[tor-dev] Proposal 312: Automatic Relay IPv6 Addresses

teor teor at riseup.net
Wed Feb 5 02:56:46 UTC 2020

Hi Nick,

Thanks so much for your review!

I've made most of the changes you've suggested, you can see the latest
version of the proposal here:

I've also made changes in response to s7r's feedback about IPv6 privacy
extensions. Since sending the draft, I've also noticed some missing
information, and some things that could be explained better.

I'm trying to keep a clear distinction in this proposal, to keep the
sponsor 55 scope manageable. So I am keeping different sections for:
  * required changes: changes that we must make to achieve the objectives
                      of sponsor 55
  * optional changes: good ideas that we can implement if we have time left
                      in sponsor 55, or in future IPv6 work

There's some flexibility, particularly if we decide that an optional
change is the fastest way to get something implemented.

I'll send another full text to the list when all the reviews are done.

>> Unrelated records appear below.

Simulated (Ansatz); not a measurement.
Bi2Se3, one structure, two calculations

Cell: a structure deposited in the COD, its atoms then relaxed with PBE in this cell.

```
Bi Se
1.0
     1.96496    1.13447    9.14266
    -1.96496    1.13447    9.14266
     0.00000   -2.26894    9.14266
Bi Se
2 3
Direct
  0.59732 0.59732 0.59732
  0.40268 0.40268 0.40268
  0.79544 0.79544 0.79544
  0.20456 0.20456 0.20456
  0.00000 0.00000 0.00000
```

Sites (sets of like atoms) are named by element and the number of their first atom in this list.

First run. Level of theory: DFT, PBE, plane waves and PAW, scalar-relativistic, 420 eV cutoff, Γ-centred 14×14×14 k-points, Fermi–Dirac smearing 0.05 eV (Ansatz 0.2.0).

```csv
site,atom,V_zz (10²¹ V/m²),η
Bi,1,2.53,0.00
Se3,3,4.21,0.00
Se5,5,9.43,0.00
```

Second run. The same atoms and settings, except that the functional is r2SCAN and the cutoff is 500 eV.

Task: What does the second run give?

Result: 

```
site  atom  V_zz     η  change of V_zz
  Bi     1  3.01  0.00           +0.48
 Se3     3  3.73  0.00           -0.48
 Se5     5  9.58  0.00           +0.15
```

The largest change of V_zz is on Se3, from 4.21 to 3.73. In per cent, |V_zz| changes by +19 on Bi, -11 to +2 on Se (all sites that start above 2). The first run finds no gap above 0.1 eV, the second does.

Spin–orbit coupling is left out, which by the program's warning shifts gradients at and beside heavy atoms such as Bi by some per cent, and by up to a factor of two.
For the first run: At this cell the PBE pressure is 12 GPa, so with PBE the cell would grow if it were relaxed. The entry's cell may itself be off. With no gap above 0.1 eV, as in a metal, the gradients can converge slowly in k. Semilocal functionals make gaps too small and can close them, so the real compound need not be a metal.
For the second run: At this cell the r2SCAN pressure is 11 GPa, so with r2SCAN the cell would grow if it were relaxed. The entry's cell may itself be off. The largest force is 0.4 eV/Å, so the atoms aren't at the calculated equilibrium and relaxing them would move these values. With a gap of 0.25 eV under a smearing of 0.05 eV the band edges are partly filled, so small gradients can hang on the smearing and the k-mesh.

I've also responded to your comments below individually:

> On 31 Jan 2020, at 08:08, Nick Mathewson <nickm at torproject.org> wrote:
> On Wed, Jan 29, 2020 at 9:04 AM teor <teor at riseup.net> wrote:
> Hello again!  This looks like another fine proposal.  I'm leaving
> comments inline, and clipping sections that I'm not commenting on.
>> Filename: 312-relay-auto-ipv6-addr.txt
>> Title: Tor Relays Automatically Find Their IPv6 Address
>> Author: teor
>> Created: 28-January-2020
>> Status: Draft
>> Ticket: #33073
>> 0. Abstract
>>   We propose that Tor relays (and bridges) should automatically find their
>>   IPv6 address, and use it to publish an IPv6 ORPort. For some relays to find
>>   their IPv6 address, they may need to fetch some directory documents from
>>   directory authorities over IPv6. (For anonymity reasons, bridges are unable
>>   to fetch directory documents over IPv6, until clients start to do so.)
>> 1. Introduction
>>   Tor relays (and bridges) currently find their IPv4 address, and use it as
>>   their ORPort and DirPort address when publishing their descriptor. But
>>   relays and bridges do not automatically find their IPv6 address.
> At the beginning of this document, we should be a bit more clear about
> which address specifically we're trying to find.  If we wanted _some_
> address, or if NAT and firewalls didn't exist, we could just open a
> socket, call getsockname(), and be done with it.  What we are looking
> for specifically is an address that we can advertise to the rest of
> the world in our server descriptor.  [I know you know this, but we
> should say so.]

Thanks, that's a great reminder. I've explained how we use the detected
IP addresses, and what kind of addresses we are looking for.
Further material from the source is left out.